Andes, Latin America: Week in Review, Venezuela

Venezuelan Lawmaker Stabbed to Death Under Mysterious Circumstances

October 3, 2014 By Staff

Top Story — A Venezuelan lawmaker was stabbed to death on Wednesday night in what authorities said was a carefully planned slaying.

Robert Serra, 27, of the ruling socialist party was killed along with his girlfriend at his home in the working class Caracas neighborhood of La Pastora, The Associated Press reported. Interior Minister Miguel Rodriguez Torres called the slaying “an intentional homicide, planned and executed with great precision.”

When he was elected to his first term in 2010, Serra was the youngest legislator to serve in Venezuela’s National Assembly.

The incident highlights Venezuela’s high violent crime rates. According to U.N. statistics, Venezuela had the second highest peacetime murder rate in the world after Honduras in 2013.

President Nicolas Maduro’s administration is making efforts to curtail violent crime.

As part of a larger security plan first launched in January, the government released a smartphone app last month, which divides Caracas into quadrants, allowing residents to directly contact police officers responsible for specific areas. A similar plan was tested in Bogota, Colombia in 2011, and was credited for contributing to a reduction in homicides.

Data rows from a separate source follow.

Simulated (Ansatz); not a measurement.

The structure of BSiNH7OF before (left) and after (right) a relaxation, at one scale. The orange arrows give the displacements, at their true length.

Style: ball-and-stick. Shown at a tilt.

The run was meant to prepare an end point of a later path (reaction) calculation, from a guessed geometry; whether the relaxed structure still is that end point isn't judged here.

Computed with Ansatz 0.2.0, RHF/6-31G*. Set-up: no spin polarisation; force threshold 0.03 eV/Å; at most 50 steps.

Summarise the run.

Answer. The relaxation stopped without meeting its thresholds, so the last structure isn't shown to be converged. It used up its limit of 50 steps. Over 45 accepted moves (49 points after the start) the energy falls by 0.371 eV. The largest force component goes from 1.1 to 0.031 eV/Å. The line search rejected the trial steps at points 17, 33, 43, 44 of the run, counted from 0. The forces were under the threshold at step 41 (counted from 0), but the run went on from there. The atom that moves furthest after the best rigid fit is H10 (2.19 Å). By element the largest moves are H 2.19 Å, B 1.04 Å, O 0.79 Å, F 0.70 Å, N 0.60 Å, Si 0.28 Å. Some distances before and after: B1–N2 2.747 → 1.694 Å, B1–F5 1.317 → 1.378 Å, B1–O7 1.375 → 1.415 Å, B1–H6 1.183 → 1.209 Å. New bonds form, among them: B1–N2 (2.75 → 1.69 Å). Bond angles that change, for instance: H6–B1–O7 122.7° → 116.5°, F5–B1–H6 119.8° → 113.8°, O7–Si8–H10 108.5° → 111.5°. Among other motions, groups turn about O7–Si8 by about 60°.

Also in September, Maduro announced the expansion – $47 million in additional funding – of a program aimed at disarming civilians and putting military troops on patrol in high-crime areas.

Despite these efforts, there are reasons to doubt the government’s intentions to fully address the country’s crime problem. Venezuela’s official homicide rate is much lower than U.N. statistics, which come from non-profit groups, suggesting the administration’s unwillingness to acknowledge the severity of the situation.

Headlines from the Western Hemisphere

North America

  • In an effort to cut down on money laundering by Mexican criminal groups, some 2,000 Los Angeles fashion businesses will be required to report large cash transactions for the next six months.
  • The state-owned Petroleos Mexicanos will hold talks aimed at working with Exxon, a U.S. oil company, in Mexico’s oil market, which was recently opened to private investment in a bid to revitalize the flagging sector.
  • Relatives of the missing Mexican students from Guerrero state joined authorities in their search efforts.
  • Following the Wednesday arrest of drug lord Hector Beltran Leyva, InSight Crime co-director Steven Dudley highlighted the genteel manner of the kingpin, who built his career through shrewd political maneuvering in a departure from the cartel scene’s usual brutality.

Caribbean

Central America

  • InSight Crime reported on the corruption of the selection process for judges in Guatemala’s appellate courts
  • Controversy over the Pacific Rim mining permit in El Salvador demonstrates a trend of corporations circumventing state domestic laws regarding extractive industries.

Andes

  • The mayoral race in Lima is still contentious, leading up to elections on Oct. 5.
  • Bolivia will begin work on a $2 billion nuclear power program this year, announced President Evo Morales, who looks all but certain to win his third consecutive term in the upcoming election.
  • After years of supplying Caribbean countries with inexpensive oil, Venezuela’s PetroCaribe may have to enforce stricter payment policies as the country’s economy suffers.

Southern Cone

  • Argentina’s economic policy will remain largely unchanged following the sudden resignation on Wednesday of its central bank head, according to cabinet chief Jorge Capitanich, an assurance which has failed to soothe the troubled markets in Buenos Aires, which fell by another 7 percent on Thursday.
  • A unique photo essay from the Associated Press chronicles the lives of “catadores”: men and women who make their living collecting and selling trash from an enormous dump in Brasilia.